Qlib Initialization

Initialization

Please follow the steps below to initialize Qlib.

Download and prepare the Data: execute the following command to download stock data. Please pay attention that the data is collected from Yahoo Finance and the data might not be perfect. We recommend users to prepare their own data if they have high-quality datasets. Please refer to Data for more information about customized dataset.
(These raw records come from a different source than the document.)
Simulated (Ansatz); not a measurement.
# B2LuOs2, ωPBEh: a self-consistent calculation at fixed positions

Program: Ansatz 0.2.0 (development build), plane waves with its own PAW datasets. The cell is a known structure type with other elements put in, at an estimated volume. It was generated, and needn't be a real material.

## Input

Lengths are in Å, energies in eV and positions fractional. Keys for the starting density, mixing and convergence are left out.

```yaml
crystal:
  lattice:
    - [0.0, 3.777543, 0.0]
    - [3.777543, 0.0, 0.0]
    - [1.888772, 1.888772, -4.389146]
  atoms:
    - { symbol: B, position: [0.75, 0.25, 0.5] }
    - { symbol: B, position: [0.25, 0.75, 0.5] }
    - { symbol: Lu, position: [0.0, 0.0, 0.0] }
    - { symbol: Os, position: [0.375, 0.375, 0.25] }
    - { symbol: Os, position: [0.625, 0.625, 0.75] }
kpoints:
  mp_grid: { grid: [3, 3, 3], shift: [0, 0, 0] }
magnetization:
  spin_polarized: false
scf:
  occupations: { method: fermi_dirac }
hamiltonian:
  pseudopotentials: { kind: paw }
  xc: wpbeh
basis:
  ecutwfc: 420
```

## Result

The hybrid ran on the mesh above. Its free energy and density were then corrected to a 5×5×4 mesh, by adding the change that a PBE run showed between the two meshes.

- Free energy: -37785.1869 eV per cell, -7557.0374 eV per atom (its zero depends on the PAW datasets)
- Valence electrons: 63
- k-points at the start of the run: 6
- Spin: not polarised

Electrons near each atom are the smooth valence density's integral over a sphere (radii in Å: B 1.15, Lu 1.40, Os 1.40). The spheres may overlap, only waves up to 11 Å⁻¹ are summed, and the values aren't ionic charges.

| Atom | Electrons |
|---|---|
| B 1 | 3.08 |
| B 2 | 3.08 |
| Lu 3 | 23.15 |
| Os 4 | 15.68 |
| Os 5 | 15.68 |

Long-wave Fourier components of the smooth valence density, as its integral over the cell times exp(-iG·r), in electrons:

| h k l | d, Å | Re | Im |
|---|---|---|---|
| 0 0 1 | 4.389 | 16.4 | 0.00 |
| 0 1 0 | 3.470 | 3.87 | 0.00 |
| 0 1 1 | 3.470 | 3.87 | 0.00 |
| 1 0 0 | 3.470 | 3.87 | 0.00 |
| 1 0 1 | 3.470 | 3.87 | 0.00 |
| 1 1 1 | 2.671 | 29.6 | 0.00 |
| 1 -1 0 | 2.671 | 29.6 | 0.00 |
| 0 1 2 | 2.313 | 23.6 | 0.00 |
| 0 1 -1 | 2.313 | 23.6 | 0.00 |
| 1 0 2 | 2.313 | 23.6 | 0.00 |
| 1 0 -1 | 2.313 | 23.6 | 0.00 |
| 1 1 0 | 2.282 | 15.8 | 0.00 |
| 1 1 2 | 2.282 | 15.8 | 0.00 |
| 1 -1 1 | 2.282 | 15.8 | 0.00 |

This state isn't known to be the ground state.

python scripts/get_data.py qlib_data --target_dir ~/.qlib/qlib_data/cn_data --region cn

Please refer to Data Preparation for more information about get_data.py,

Initialize Qlib before calling other APIs: run following code in python.

import qlib
# region in [REG_CN, REG_US]
from qlib.constant import REG_CN
provider_uri = "~/.qlib/qlib_data/cn_data"  # target_dir
qlib.init(provider_uri=provider_uri, region=REG_CN)

Note

Do not import qlib package in the repository directory of Qlib, otherwise, errors may occur.

Parameters

Besides provider_uri and region, qlib.init has other parameters. The following are several important parameters of qlib.init (Qlib has a lot of config. Only part of parameters are limited here. More detailed setting can be found here):

  • provider_uri

    Type: str. The URI of the Qlib data. For example, it could be the location where the data loaded by get_data.py are stored.

  • region
    Type: str, optional parameter(default: qlib.constant.REG_CN).

    Currently: qlib.constant.REG_US (‘us’) and qlib.constant.REG_CN (‘cn’) is supported. Different value of region will result in different stock market mode. - qlib.constant.REG_US: US stock market. - qlib.constant.REG_CN: China stock market.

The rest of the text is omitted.